Hi all,
In the course of investigating [1], I set out to understand why this
sequence of messages is printed every boot, even when nobody is using
perf at all:
perf: interrupt took too long (2516 > 2500), lowering kernel.perf_event_max_sample_rate to 79000
perf: interrupt took too long (3156 > 3145), lowering kernel.perf_event_max_sample_rate to 63000
perf: interrupt took too long (4014 > 3945), lowering kernel.perf_event_max_sample_rate to 49000
perf: interrupt took too long (5035 > 5017), lowering kernel.perf_event_max_sample_rate to 39000
perf: interrupt took too long (6302 > 6293), lowering kernel.perf_event_max_sample_rate to 31000
perf: interrupt took too long (7879 > 7877), lowering kernel.perf_event_max_sample_rate to 25000
perf: interrupt took too long (9852 > 9848), lowering kernel.perf_event_max_sample_rate to 20000
It turns out this happens because of how the dynamic sample rate
throttling interacts with the perf hardware watchdog. Patch [2/2] is my
attempt to prevent the dynamic throttling logic from acting solely based
on the latency of the watchdog NMI.
Intel CPUs were happy with that. But AMD CPUs still printed the messages!

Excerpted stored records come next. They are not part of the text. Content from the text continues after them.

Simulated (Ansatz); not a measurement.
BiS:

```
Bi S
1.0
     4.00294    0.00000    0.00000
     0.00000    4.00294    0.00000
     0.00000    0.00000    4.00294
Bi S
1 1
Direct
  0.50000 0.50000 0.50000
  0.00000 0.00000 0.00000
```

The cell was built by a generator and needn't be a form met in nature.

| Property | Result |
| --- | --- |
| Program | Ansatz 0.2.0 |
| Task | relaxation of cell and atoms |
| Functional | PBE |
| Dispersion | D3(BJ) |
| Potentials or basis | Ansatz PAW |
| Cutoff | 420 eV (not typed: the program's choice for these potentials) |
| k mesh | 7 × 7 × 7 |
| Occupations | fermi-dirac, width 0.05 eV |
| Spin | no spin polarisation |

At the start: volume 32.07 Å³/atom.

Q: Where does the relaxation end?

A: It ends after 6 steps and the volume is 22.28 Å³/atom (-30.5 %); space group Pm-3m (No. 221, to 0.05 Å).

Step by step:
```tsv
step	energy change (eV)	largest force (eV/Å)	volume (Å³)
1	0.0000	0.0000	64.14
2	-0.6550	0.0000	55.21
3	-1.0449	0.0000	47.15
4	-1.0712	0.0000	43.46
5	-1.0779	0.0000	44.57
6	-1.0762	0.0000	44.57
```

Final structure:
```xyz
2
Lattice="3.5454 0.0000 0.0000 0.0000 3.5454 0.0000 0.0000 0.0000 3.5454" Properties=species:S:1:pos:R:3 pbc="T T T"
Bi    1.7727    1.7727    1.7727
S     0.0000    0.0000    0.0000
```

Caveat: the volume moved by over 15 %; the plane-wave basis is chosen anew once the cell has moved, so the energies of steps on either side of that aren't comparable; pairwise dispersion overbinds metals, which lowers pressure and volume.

That happens because AMD CPUs have a second PMU facility with its own
NMI handler, and both NMI handlers average in their latency, even when
they don't actually handle the NMI.
Patch [1/2] fixes that, which is a correctness issue entirely
independent of patch [2/2]. But it also happens to be required for patch
[2/2] to achieve its goal on AMD CPUs, so I sent them together.
Thanks,
Calvin
[1] https://lore.kernel.org/all/acMe-QZUel-bBYUh@mozart.vkv.me/
Calvin Owens (2):
perf/x86: Avoid double accounting of PMU NMI latencies
perf: Don't throttle based on NMI watchdog events
arch/x86/events/amd/ibs.c | 6 +++---
arch/x86/events/core.c | 3 ++-
kernel/events/core.c | 14 ++++++++++++++
3 files changed, 19 insertions(+), 4 deletions(-)
--
2.47.3